LUDWIG FEUERBACH (1804-1872). An honest thinker, who recognised that there was an unbridgable gulf between philosophy and theology. He left the Hegelian school, which can be so well adapted to the need of theologians, and considered as the only source of religion—the human brain. "The Gods are only the personified wishes of men," he used to say. He brought German philosophy down from the clouds to cookery by declaring: "Der Mensch ist, was er isst" ("Man is what he eats"). He was a believer in what he called "Healthy sensuality," which made him the philosopher of artists in the 'thirties and 'forties of the last century, amongst others of Richard Wagner. The latter, however, afterwards repented, and, by way of Schopenhauer, turned Christian.
Feuerbach came from a family that would have been the delight of Sir Francis Galton, author of "Hereditary Genius." Feuerbach's father was a famous jurist, who had five sons, all of whom attained the honour of appearing in the German Encyclopædias. The philosopher was the fourth son. Again: the famous painter Anselm Feuerbach was his nephew, the son of his eldest brother.

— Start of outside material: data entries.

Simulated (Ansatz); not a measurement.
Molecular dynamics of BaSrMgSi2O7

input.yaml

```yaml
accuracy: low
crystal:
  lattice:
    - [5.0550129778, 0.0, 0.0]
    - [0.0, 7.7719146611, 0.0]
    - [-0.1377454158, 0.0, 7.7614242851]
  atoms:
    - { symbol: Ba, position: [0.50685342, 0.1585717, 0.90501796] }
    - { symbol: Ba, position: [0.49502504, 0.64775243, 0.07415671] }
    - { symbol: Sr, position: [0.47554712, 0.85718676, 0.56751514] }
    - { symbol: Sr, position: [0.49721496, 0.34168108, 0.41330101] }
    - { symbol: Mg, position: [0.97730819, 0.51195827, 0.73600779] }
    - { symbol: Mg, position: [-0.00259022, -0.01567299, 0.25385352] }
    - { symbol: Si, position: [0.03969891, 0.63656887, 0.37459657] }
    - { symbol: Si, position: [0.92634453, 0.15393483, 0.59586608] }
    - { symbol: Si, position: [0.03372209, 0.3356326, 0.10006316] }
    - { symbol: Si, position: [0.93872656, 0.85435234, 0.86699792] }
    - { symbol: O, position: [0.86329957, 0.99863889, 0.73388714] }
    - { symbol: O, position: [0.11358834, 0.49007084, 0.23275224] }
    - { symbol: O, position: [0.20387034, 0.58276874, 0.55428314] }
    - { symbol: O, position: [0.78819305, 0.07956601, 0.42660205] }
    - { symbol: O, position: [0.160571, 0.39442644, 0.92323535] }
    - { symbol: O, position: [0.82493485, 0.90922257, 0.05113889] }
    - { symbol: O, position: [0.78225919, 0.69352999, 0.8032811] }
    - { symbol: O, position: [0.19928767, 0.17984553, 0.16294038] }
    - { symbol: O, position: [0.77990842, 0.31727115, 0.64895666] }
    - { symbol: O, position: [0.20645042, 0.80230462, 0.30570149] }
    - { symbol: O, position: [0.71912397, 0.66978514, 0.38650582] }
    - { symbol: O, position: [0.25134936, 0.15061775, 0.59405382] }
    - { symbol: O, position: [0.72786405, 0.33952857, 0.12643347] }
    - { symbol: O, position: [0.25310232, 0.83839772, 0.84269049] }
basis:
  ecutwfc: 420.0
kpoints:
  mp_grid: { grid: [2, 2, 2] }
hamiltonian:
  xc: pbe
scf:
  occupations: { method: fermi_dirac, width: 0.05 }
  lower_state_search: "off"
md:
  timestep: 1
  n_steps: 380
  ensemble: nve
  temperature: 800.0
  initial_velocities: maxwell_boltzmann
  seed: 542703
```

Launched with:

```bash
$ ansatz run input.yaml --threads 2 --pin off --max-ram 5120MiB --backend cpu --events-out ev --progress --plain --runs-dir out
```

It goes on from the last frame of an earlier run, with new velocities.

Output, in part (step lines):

BRUNO BAUER (1809-1882). A destructive commentator of the New Testament. He belonged to the school of "higher" criticism which has done so much to "lower" Christianity in the eyes of savants and professors and so little in those of mankind at large. His "Critique of the Evangelistic History of Saint John" (1840) and his "Critique of the Evangelistic Synoptists" (1841-42) had just been published when Heine wrote "Atta Troll."
CANTO IX
MOSES MENDELSOHN (1729-1786). Grandfather of the famous composer. He was a Jewish philosopher and a friend of Lessing's, who, it is supposed, took him as his model for "Nathan the Wise." He freed his German co-religionaries from the oppressive influence of the Talmud.
CANTO X
PROPERTY IS THEFT. A dictum of Prudhon.
CANTO XII
REIGN OF DWARFS. The approaching rule of clever little trades-people, whose turn it will soon be if democracy progresses as at present. Compare Nietzsche's "Zarathustra," Part III, 49, "The Bedwarfing Virtue": "I pass through this people and keep mine eyes open: they have become smaller, and ever become smaller: the reason thereof is their doctrine of happiness and virtue."
THIS CONCLUSION. "Lo, I kiss, therefore I live"—a witty travesty of Descartes' "Cogito, ergo sum."